In the private consultant role, the CPA provides assistance more like that of an advocate to help the attorney identify the case’s strengths and weaknesses or to develop strategy against the opposition.
When acting as an expert witness, CPAs need to make clear to the attorney and client that the CPA's role is not to become the client's advocate. Client advocacy is a proper role for lawyers, but not for CPAs who will provide expert testimony. The CPA's role is to form an objective professional opinion based on either facts or hypotheses.
As expert witnesses, CPAs need to maintain objectivity at all times in a litigation services assignment. Of course, they also need to present and defend their position with strength and conviction.
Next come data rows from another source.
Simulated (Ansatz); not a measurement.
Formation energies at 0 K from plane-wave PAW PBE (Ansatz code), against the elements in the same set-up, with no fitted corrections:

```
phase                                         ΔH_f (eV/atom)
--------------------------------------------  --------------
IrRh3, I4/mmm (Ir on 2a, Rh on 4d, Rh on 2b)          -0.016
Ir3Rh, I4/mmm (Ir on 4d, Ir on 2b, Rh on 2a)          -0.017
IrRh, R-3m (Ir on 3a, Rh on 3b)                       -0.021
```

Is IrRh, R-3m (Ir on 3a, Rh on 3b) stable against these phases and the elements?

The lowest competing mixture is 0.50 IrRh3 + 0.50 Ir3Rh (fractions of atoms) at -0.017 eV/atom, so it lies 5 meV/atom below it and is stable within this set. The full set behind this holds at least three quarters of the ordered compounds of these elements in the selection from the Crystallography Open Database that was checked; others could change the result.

An attorney or client who restricts the CPA's investigation by limiting access to the facts or by trying to influence the CPA's judgment endangers the CPA's reputation and the ultimate success of the case. The CPA needs a fair amount of freedom in determining the scope of the engagement after the duties have been established.
The CPA should be wary of the attorney or client who seeks expert testimony but is unwilling to provide the necessary time and resources to properly prepare a professional opinion. If the attorney or client is unwilling to disclose all relevant facts about the litigation or to provide sufficient preparatory time, it is appropriate for the CPA to consider declining or withdrawing from the engagement.
In some situations, however, an attorney's limited presentation of the facts to a CPA could be considered appropriate. This would apply if the attorney wants the CPA's contribution limited to testimony addressing a hypothetical construct presented at trial and the trier of fact is aware of the limitations.
Few engagements are as demanding as those requiring CPAs to be expert witnesses at trial. Their every word, either in a deposition or on the stand at trial, will be scrutinized by intelligent and experienced attorneys and opposing experts.
Any weakness or inconsistency in testimony will likely be caught and turned against the expert witnesses. Therefore, it is necessary that CPAs review testimony given in previous engagements to be sure it is consistent with the testimony expected in the prospective engagement. CPAs who have no previous testimonial experience should consider whether their background is appropriate for the prospective engagement and whether this litigation is a proper one for their first experience.
CPAs must consider whether the position they are to testify on is consistent or inconsistent with the position of the client. It can be extremely embarrassing to the CPA to give testimony that contradicts the client's positions, especially if it concurs with the opposition's news, and then to have the inconsistency disclosed by the opposition.